Historical note: Sharpy originally used a
Sharpy.Strreadonly struct wrapper. This was removed — see SRP-0007 for rationale.
UTF-16 Code Units¶
All string operations in Sharpy work with UTF-16 code units, not Unicode code points or grapheme clusters. This matches C# behavior exactly.
len() returns UTF-16 code units:
# ASCII characters: 1 code unit each
len("hello") # 5
# Most common characters: 1 code unit each
len("café") # 4 (é is a single code unit U+00E9)
# Emoji and rare characters: 2 code units (surrogate pairs)
len("😀") # 2 (U+1F600 requires surrogate pair)
len("𝄞") # 2 (musical G clef, U+1D11E)
# Combined
len("Hi 😀!") # 6 (H=1, i=1, space=1, 😀=2, !=1)
Indexing returns UTF-16 code units:
s = "hello"
s[0] # 'h'
s[4] # 'o'
# With emoji
s = "Hi 😀!"
s[0] # 'H'
s[3] # '\uD83D' (high surrogate of 😀)
s[4] # '\uDE00' (low surrogate of 😀)
s[5] # '!'
Slicing operates on UTF-16 code units:
s = "café"
s[0:4] # "café"
s[0:3] # "caf"
# Slicing through a surrogate pair can produce invalid strings
s = "A😀B"
s[0:2] # "A\uD83D" - contains unpaired surrogate (may cause issues)
s[0:3] # "A😀" - correct
Comparison with Python¶
| Operation | Python 3 | Sharpy / C# |
|---|---|---|
len("😀") |
1 (code point) | 2 (UTF-16 code units) |
"😀"[0] |
'😀' (full character) | '\uD83D' (high surrogate) |
| Internal encoding | Flexible (Latin-1/UCS-2/UCS-4) | Always UTF-16 |
| Iteration unit | Code points | UTF-16 code units |
Iterating Over Strings¶
Iterating over a string yields single-character str values (one UTF-16 code unit each), via StringHelpers.Iterate():
Each iteration variable c is a str (not a char), matching Python's behavior where iterating a string yields single-character strings.
Working with Unicode Correctly¶
For applications that need to work with user-perceived characters (grapheme clusters) or Unicode code points, use the appropriate .NET APIs:
from system.globalization import StringInfo
# Get grapheme clusters (user-perceived characters)
text = "café" # 'e' + combining acute accent (if composed that way)
info = StringInfo(text)
length_in_graphemes = info.length_in_text_elements
# Enumerate code points
from system.text import Rune
for rune in text.enumerate_runes():
print(rune)
Note: A dedicated grapheme cluster module for Sharpy is planned for a future version.

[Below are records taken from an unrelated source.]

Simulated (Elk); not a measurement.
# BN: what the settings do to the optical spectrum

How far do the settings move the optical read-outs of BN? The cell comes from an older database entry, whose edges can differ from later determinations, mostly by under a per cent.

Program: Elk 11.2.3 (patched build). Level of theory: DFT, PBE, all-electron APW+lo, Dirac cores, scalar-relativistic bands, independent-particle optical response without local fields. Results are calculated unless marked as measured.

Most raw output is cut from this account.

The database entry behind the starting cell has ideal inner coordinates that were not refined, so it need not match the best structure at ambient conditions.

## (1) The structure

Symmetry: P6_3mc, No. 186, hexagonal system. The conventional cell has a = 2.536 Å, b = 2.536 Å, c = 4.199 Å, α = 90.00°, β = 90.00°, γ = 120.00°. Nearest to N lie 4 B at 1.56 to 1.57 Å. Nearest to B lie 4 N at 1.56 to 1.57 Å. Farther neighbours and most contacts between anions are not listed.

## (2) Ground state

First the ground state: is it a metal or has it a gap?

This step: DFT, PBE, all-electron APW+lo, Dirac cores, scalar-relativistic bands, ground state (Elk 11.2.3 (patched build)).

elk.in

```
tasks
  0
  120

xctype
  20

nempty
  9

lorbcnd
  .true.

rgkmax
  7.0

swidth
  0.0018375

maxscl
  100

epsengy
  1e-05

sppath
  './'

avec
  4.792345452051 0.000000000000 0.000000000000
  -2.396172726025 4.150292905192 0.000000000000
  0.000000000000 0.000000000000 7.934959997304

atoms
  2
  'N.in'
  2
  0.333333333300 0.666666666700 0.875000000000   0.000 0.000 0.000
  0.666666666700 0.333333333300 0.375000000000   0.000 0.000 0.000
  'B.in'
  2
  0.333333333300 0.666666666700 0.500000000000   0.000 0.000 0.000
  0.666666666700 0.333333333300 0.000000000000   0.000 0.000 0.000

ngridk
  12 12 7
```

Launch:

String Literals and Escapes¶
String literals in source code are UTF-8 encoded (per Sharpy's source file encoding), but are converted to UTF-16 System.String values at compile time:
# All produce valid UTF-16 strings
ascii_str = "hello"
unicode_str = "héllo wörld"
emoji_str = "Hello 😀 World"
escape_str = "\u0048\u0065\u006C\u006C\u006F" # "Hello"
String Method Availability¶
Sharpy provides Python-compatible string methods as extension methods on string in Sharpy.StringExtensions. The compiler's NameMangler converts snake_case method names to PascalCase (e.g., upper → Upper), and generated code includes using global::Sharpy; to bring these extensions into scope.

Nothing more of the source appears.